The first time the White House called me, I was at a protest.
It was late November 2014, a week after a grand jury had declined to indict Officer Darren Wilson in the killing of unarmed teenager Michael Brown in Ferguson, Missouri. Organizers had secretly planned a staggered shutdown of St. Louis malls on Black Friday, the biggest shopping day of the year, rallying hundreds of protesters to send an unapologetic message: Until our laws and their enforcers treat black Americans equitably and with full respect, until police officers stop killing us, we will not continue business as usual. It was the stuff of Martin Luther King Jr.’s Letter from a Birmingham Jail, the political text that had most sustained me as I and others began to build what is now referred to as the Black Lives Matter movement. We were beginning to engage supporters worldwide in an effort to “dramatize the issue [such] that it can no longer be ignored,” as King wrote.

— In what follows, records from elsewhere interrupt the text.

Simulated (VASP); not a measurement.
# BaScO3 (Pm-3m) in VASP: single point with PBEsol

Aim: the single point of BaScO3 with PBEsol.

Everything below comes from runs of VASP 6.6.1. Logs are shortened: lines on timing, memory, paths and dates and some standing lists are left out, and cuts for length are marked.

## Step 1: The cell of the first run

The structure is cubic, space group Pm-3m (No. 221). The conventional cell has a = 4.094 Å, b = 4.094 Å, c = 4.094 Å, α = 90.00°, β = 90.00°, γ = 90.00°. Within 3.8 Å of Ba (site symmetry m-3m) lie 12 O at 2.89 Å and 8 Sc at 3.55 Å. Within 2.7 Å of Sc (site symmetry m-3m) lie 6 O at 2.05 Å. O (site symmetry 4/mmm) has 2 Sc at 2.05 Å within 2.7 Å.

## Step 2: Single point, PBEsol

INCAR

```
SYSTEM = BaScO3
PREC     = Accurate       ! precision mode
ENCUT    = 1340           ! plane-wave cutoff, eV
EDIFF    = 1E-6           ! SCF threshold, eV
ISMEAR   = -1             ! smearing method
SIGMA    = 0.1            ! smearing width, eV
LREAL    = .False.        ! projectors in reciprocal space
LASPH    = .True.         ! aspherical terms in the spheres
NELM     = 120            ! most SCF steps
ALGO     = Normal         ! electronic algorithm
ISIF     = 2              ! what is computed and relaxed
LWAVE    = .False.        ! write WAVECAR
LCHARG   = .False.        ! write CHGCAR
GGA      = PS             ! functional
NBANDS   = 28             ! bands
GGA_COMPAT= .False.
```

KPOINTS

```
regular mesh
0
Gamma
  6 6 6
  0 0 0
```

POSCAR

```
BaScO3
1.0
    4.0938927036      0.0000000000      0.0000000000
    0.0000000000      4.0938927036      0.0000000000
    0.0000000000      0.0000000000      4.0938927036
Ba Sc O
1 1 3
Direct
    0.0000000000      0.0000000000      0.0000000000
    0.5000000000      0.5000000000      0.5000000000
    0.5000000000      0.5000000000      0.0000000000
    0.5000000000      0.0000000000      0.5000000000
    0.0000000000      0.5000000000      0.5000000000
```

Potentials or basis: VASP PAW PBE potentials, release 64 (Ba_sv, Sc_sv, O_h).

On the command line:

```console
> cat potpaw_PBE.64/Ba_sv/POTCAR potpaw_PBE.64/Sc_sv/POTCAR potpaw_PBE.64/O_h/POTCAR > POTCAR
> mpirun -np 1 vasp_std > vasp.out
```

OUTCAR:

Now, as drums were played and chants were sung in St. Louis, I listened on the phone to a White House staffer in Washington telling me to get on a plane the next day for a meeting I should “be sure not to miss.” That happened to be the same day as the first meeting of Missouri’s Ferguson Commission, to which the governor had appointed me and 15 others to address the roots of the Ferguson uprising. I had joined that group hesitantly, unsure how transformative a bureaucratic venue could really be. As I protested in St. Louis, I faced an even bigger decision: The highest point in the very government hierarchy that my fellow protesters and I had spent months challenging was finally asking to hear from us. But would it matter?
Bringing a spirit of protest into the halls of power presents an inherent challenge. There is understandable skepticism, especially in communities of color, when any of us with black skin are invited to the proverbial table. From the civil rights era to today, we have been burned before, both by politicians who weren’t genuine and activists who were easily bought. Now, black communities were watching our nascent movement expectantly. We had been accused of lodging complaints and heightening racial polarization without offering solutions—accusations that ignored both the demands we shared and the fact that identifying racism is not the same as perpetuating racism. Meeting with the president could be another chance to make clear how serious we were about policy change. Still, if we gave in too easily, or just showed up to legitimize a meaningless political exercise, our credibility would be undermined and our work harmed.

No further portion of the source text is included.